Jesse Tree Devotional: December 21

Luke 2:15-21
When the angels had left them and gone into heaven, the shepherds said to one another, “Let us go now to Bethlehem and see this thing that has taken place, which the Lord has made known to us.” So they went with haste and found Mary and Joseph and the child lying in the manger. When they saw this, they made known what had been told them about this child, and all who heard it were amazed at what the shepherds told them, and Mary treasured all these words and pondered them in her heart. The shepherds returned, glorifying and praising God for all they had heard and seen, just as it had been told them. When the eighth day came, it was time to circumcise the child, and he was called Jesus, the name given by the angel before he was conceived in the womb.

Reflection 
This past week, my family and I were playing a new western themed board game called Western Legends. It’s a “sandbox” game, which means you can move your character around the board at your own leisure in order to do western type things a certain locations. For example, you can wrangle cattle, prospect for gold, play poker at the saloon, or rob the bank (if you’re so inclined). While we were playing, I was reading some of the text on the back of the card, which is meant to add a story element to the gaming experience. I casually noted that these little western themed paragraphs were “flavor text” for the game. 

Shannon looked at me with a furrowed brow and asked what I meant. It was term that she hadn’t heard before that afternoon. I proceeded to explain that in the tabletops gaming world, when game designers and publishers include a narrative facet to a game that doesn’t actually have any bearing on the competitive or strategic aspects of the game, it’s often referred to as “flavor text.” In other words, text is added as “flavor” to the game. They make the gaming experience more interesting or flavorful for the players, but in the end, they don’t add anything mechanically substantial to the game itself. 

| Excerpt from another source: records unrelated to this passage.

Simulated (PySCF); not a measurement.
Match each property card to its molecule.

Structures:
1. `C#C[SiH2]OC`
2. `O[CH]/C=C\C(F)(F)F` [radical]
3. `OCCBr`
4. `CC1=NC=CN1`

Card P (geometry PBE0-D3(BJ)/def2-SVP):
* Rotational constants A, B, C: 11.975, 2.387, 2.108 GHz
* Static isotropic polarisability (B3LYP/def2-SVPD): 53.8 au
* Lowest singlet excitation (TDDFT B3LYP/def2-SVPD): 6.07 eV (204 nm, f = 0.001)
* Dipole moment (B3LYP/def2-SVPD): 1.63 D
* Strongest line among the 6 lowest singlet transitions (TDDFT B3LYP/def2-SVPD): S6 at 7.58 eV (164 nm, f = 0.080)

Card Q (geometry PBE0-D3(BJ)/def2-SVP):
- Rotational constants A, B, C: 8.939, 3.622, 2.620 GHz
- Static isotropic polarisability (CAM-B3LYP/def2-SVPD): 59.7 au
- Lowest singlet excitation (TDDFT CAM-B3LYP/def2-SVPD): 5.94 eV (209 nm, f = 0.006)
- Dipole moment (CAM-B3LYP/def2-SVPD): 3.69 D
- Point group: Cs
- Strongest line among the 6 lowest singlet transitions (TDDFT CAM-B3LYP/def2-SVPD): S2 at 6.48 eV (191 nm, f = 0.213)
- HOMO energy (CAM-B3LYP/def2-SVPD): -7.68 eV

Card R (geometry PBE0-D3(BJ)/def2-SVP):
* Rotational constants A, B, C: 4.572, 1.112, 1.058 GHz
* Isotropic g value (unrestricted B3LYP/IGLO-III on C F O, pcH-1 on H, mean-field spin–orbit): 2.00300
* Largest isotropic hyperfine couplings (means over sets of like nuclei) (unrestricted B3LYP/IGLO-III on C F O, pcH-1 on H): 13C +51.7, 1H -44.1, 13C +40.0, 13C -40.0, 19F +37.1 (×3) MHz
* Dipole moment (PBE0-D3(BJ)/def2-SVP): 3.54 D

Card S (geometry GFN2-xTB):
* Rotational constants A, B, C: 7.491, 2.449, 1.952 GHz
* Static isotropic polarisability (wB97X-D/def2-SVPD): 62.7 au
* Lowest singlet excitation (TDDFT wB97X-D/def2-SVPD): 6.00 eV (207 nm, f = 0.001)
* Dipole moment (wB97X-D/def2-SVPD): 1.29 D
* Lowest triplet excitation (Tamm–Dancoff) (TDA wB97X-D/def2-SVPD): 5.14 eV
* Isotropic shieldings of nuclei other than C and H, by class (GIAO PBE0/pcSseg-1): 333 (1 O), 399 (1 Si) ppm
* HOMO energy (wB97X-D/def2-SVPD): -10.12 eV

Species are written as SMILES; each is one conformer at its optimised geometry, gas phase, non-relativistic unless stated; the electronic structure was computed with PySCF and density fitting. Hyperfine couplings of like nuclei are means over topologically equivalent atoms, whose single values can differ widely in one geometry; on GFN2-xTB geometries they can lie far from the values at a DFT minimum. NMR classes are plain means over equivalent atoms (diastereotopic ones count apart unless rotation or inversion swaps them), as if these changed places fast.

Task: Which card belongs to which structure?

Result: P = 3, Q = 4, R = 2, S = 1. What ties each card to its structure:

Over the years, I’ve come to the perspective that when people read our passage today that they see it as flavor text. When you read the whole story of Jesus’ birth, we have strong main characters like Jesus and Mary. The center of the action is around their dilemma. Joseph and the inn keeper are the supporting cast, as you need both of them for the story to progress. The wise men or Magi (who shouldn’t be at the birth in the first place, due to the distance they would have travelled to get to Bethlehem) are kind of cameo characters who serve their role at the end of the story to validate it for a wider audience. They are important to the story line, but have an auxiliary role that when removed doesn’t distract from the main point. 

Then there are the shepherds and their sheep. Aren’t they cute? We put them in the background of our nativity scenes with their sheep. They are often leaning on a staff and look like teenage boys. We lean our wobbly sheep figurines next to them for support, and that’s pretty much what they become–flavor text to support the larger scene of Jesus’ birth. 

But they are so much more than that in this story. When we consider the humble nature of Christ’s birth and how it’s meant to represent the larger “upside-down” kingdom that Jesus brings into the world, the shepherds’ role in the story takes on a new meaning. They were the locals, who symbolize the common everyday folk that Jesus came to seek out. The shepherds weren’t important. They were laborers who worked for the flock owner and got stuck with the night shift. They didn’t have money, fame, or power. Both the shepherds and their flocks are symbols for the very people Jesus would minister to in about thirty years. In many ways, they are “us” in that story and their presence on the first night of Jesus’ earthly life is significant, because it means that “we” were represented in the story. We didn’t provide safe passage, housing, or honor the new born babe with gifts, but were not just flavor text. We were the ones who marveled, and continue to marvel to this day, at the miracle of God’s birth that night. And, just like the shepherds who, after seeing the Christ-child, went out and shared the news of his birth. In this holy season, how much more are we called to share of Christ’s birth to all those whom we encounter.